I have considered this as well but the commercial VFD I am using does not have any provisions for driving phases at different voltages. I don't want to delve into the mess of making my own VFD for this project. (or buying one)

Small battery storage for starting power (and other uses) would be nice but I would like to avoid having a 250v string of batteries if possible. Ideally there would be no voltage regulation on the output of the solar panels to the VFD; I should be able to set up the panels to keep the open circuit voltage below the maximum input voltage.

[coppice]

Modern refrigerators are VFD based, so theoretically they should run on DC. If not, remove the PFC module.

Only a small number of high end fridges are VFD at this time, although its certain to grow. VFD is far  more common in air cons.

[Photon939]

Modern refrigerators are VFD based, so theoretically they should run on DC. If not, remove the PFC module.

Only a small number of high end fridges are VFD at this time, although its certain to grow. VFD is far  more common in air cons.

Really? Well, seems I'm too optimistic.

I'd be interested in reading any documentation you have on a VFD refrigerator system if you have any

[Seekonk]

I can see the wives as everyone starts tearing into that new refrigerator.  I do store cold in my fridge.  I live 5 months off grid each year running fridge on solar panels only during the day and operating on the edge of freezing.  Car battery (from vehicle not taken) is used only for start surge current, the rest of the power is real time.  The secret is a large mass of liquid to get through the night.  It is surprisingly successful.  Excess power makes hot water for showers etc. Haven't had to turn on the propane water heater in years.  Everything operates at power point.  Amazing what you can live on if a little thought is put into it.

[Photon939]

Just to add a quick update to the thread, I contacted a local solar installer and quoted me about $13K all said and done (after tax incentives) to install a 6.5KW grid tie system.

Since PA has net metering laws I can generate excess during the day and as long as I consume it all at night, get paid the full rate including distribution etc for the excess power generated during the day.

Currently looking into ways to get the cost of the system down. There is a local company in NJ selling panels at great prices ($0.60/watt) and will see if they will install them instead.

[grifftech]

use a dc motor and an automotive compressor.

[grifftech]

 

use a dc motor and an automotive compressor.

  I forgot to add a belt and something to mount the motor and compressor to.

[johansen]

Just to add a quick update to the thread, I contacted a local solar installer and quoted me about $13K all said and done (after tax incentives) to install a 6.5KW grid tie system.

Since PA has net metering laws I can generate excess during the day and as long as I consume it all at night, get paid the full rate including distribution etc for the excess power generated during the day.

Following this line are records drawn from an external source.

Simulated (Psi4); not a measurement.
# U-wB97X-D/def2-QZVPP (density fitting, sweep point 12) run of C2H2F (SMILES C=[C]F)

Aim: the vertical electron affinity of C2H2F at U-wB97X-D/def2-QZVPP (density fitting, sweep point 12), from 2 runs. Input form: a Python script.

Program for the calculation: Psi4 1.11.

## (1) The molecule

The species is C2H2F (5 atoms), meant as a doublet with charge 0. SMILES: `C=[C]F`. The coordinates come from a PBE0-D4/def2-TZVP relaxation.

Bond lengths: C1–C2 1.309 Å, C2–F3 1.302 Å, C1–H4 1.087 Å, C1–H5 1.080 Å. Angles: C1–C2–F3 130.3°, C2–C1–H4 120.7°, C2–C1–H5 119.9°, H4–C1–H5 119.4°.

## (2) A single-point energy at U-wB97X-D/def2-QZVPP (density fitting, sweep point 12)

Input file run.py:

Currently looking into ways to get the cost of the system down. There is a local company in NJ selling panels at great prices ($0.60/watt) and will see if they will install them instead.

if i buy about 3 to 5 grand worth of panels, can get them for 35 to 50 cents a watt, but would have to pay for shipping. if that price includes the shipping then 60 cents a watt might be fair game, depending on how many panels you buy.

But when things are too good to be true, they usually are.

can your grid tie offer recharge batteries and operate without the grid? if not, i wouldn't bother.

the reason is simple, if the utility plus solar plus grid tie = pay off within a dozen years.. something is too good to be true, why wouldn't the utility buy their own solar panels and inverters?

ah, the tax benefits.. yes. well, screw someone else's kids with an immoral tax, deception and debt backed monetary system. anyhow, if none of that is involved, whats stopping you from getting off the grid?

[johansen]

use a dc motor and an automotive compressor.

bearing and seal losses.

just cut off the top of a standard single phase compressor and rewind the motor for 3 phase. (low voltage, if warranted)

several of the compressors i have torn apart had no epoxy or anything in the windings. you should be able to fit more copper in it than you pulled out.